1. The United States Doesn't Even Know What Its $1 Coin Is Worth
We provide Congress with timely information that is objective, fact-based, nonpartisan, nonideological, fair, and balanced.--GAO mission statement
Since the 1970s, there have been recurrent legislative proposals to replace the $1 Federal Reserve note with a $1 United States coin. Since 1990, these proposals have been debated primarily based on the financial benefit to the US, as estimated in a series of Government Accountability Office (GAO) reports.  Using a model developed by the Fed, the GAO has estimated losses of a few billion dollars during a changeover period, and gains of a few billion dollars after 30 years. These estimates have been universally accepted as reasonable and objective by pro and con politicians and factions, by all branches of government, and by all the media (until recently--see footnote 7).
In fact, assuming the very same note retirement and coin production schedules and costs as the GAO assumed in its March 2011 report, Replacing the $1 Note with a $1 Coin Would Provide a Financial Benefit to the Government, the public debt would be reduced by about $12 billion in the 4 year changeover period, and by about $60 billion over 30 years. The discrepancy is due to the GAO counting only a fraction of the "seigniorage"--the profits that automatically accrue from issuing fiat currency. For three or four years, I have tried to enlighten my representatives and the public--by OpEdNews articles, blog comments, correspondence, and even litigation. 

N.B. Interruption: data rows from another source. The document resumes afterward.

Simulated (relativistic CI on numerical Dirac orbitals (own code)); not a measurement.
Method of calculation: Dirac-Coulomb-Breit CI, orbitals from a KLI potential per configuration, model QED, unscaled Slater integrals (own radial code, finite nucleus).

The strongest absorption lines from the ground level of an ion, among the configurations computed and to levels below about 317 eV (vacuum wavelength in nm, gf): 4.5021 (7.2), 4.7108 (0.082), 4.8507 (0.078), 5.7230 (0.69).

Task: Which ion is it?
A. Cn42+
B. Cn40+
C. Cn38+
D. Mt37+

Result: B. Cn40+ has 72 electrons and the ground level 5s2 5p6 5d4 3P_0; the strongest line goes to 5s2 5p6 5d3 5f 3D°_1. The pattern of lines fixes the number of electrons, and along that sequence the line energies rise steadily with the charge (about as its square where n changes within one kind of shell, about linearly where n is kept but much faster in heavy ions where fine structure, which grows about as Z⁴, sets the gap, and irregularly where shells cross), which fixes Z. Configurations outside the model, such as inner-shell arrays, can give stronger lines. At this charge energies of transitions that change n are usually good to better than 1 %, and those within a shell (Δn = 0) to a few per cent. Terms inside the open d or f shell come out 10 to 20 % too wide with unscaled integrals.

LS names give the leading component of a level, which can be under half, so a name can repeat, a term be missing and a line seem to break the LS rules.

In a January 5, 2015 e-mail to the GAO, I reiterated that its estimates "fail to include the face-value of new $1 coins; and mistakenly suppose that the retirement of $1 Fed notes triggers the sale of equivalent Treasuries." The face-value of coins (i.e. $1 minus production cost per coin) is uncounted without explanation. The interest savings due to this reduction in public debt are counted. However, the GAO erroneously assumes that when notes are retired, there is a matching sale of treasuries, resulting in lower Fed profits being returned to the Treasury. In fact, treasury sales are triggered not by cash outstanding but by reserve balances. 
The GAO replied that the
GAO conducts its work generally in response to legislative mandates or requests from Congressional members. At this time, we do not have any directives from Congress to revisit our analysis. We will certainly consider the information you've provided if they request us to review these issues again.
My GAO correspondence was reviewed by the Dollar Coin Alliance (DCA), which has long lobbied for the dollar coin, and to which I have posted numerous e-mails and comments. But the DCA sadly continues to promote the dollar coin based on the GAO's seigniorage formula, thus damning its cause by faint praise. The DCA has yet to respond re my estimates, and has not replied to e-mails requesting a quote for this article.
Other than silence, a typical response is that of my rep, Senator Feinstein . In June, 2013, I urged her to support bill S. 1105, which proposed to replace all $1 bills with $1 coins. I tersely wrote that the March 2011 GAO report had grossly understated benefits due to seigniorage. She replied :
A March 2011 report by the Government Accountability Office (GAO) estimated that replacing bills with coins would save the government approximately $5.5 billion over 30 years. The savings are generated because coins last as many as 30 years while bills wear out in an average of only 21 months.
Feinstein's response not only supposes me ignorant of the GAO report that I had specifically criticized, but it grossly mistakes that report. The GAO estimated that in the long run it costs slightly more to produce coins than notes, not less. Overall savings accrue not from the greater durability of coins compared to paper, but from the tiny fraction of seigniorage that the GAO does include, which outweighs the increase in production costs.
Such ignorance manifests that the Congress is cognitively incapable of meaningful decision-making re the issuance of $1 coins. It does not have a remotely accurate idea of what its very own $1 coin is worth. 2. Thanks To The Fed, Most Folk Don't Know What Their $1 Coin Looks Like, Let Alone What It Could Be
Another Danger of the TPP: It Sacrifices Monetary Sovereignty , by Joe Firestone, attacks various threats to sovereignty and democracy only in terms of constraints imposed on the United States government. But no discussion of sovereignty is complete without due discussion of the ultimate sovereign--we the people. [Music.]
The Federal Reserve Board squarely places the people first in a December 2013 paper, Costs and Benefits of Replacing the $1 Federal Reserve Note With A $1 US Coin . According to the Fed paper (pages 6-7):
The public has consistently demonstrated a strong preference for the $1 note over the $1 coin.
But how true is this? I make a practice of treating house guests to a $1 Presidential coin. Over 50% do not recognize them, and even wonder whether they are real money. The first time I got them (from a local Bank of America), I asked for 20 $1 coins in exchange for a $20 note. "No, I don't think we have them" replied the teller. I insisted that she check with her manager. The response was yes, but could I make it $25 since they only had them in rolls of 25? The unavailability of $1 coins has persuaded many basic vending machine manufacturers, e.g. of pay phones, not to provide for them.